A confession adventure

2 mins read
confession
Shutterstock

Kathryn Jean Lopez“I can’t hear you!”

So said the priest to whom I had just poured out my heart and soul in confession. It was the first days of an open church at a prominent shrine on the East Coast. A friend — a Sister of Life — and I had waited in line, got our temperatures checked, gave our names and numbers and went through multiple checkpoints stating our reasons for being in the church: confession! Then I had to negotiate a bit to pray in an actual pew. It was immediately sanitized after I left. When I dared to linger for a moment of grieving, seeing a beloved chapel on lockdown, I was hollered at to exit.

It was all a bit humiliating.

It made sense that the priest couldn’t hear me. I had opted for anonymous confession when a guard gave me the option. So I was directed to a blue piece of tape on the floor behind a priest sitting in a chair facing an altar in the other direction. I knelt, and after I gave my confession, he turned around and directed me to stand in front of him and start all over again. My friend had a similar situation, which included a language barrier. And did I mention that the organ was playing?
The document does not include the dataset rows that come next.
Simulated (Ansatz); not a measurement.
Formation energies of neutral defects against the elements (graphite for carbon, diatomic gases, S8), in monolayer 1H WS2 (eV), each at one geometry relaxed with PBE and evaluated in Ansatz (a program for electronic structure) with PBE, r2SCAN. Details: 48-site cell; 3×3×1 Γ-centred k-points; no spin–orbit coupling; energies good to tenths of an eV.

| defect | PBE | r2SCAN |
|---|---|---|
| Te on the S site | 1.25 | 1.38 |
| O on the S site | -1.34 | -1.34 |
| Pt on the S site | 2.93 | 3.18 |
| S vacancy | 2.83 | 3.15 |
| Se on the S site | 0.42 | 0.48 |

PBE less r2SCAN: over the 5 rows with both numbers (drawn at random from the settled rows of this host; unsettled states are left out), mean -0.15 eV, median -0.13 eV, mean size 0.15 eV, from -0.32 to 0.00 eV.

There’s a story of St. Damien of Molokai, who was ministering to lepers, having to shout his confession from a boat to a bishop on another, bigger boat. Another friend, who had gone to the same church a few days before, dubbed her experience similar to his. Yes, she was (slightly) exaggerating. But this is new territory for us, isn’t it?

But, you know what? It was totally worth it. If I had to do it again, I would. Making a confession St. Damien-style definitely isn’t my first choice. But I went months without confession. And I never want to do it again. I used to say that I would die without confession. If I went more than two weeks or so, I’d start feeling overwhelmed by my weakness. And I surely was tested, and I found out there was some real truth to that conviction.

God gives you the grace, even when you can’t access his mercy in the sacrament, but it was painful. What growth in gratitude I experienced for all those times I had my choice of confession times, when I could go weekly if I so desired! There’s nothing quite like absolution — to go to Jesus in the person of the ordained priest and express your true sorrow.

I’ve been thinking a lot about people who haven’t been to confession in a long while. I hope that they don’t walk into the adventure I did. I hope they feel so fully embraced by the Church, showing the love of the Lord with the same kind of gratuitous generosity he shows us.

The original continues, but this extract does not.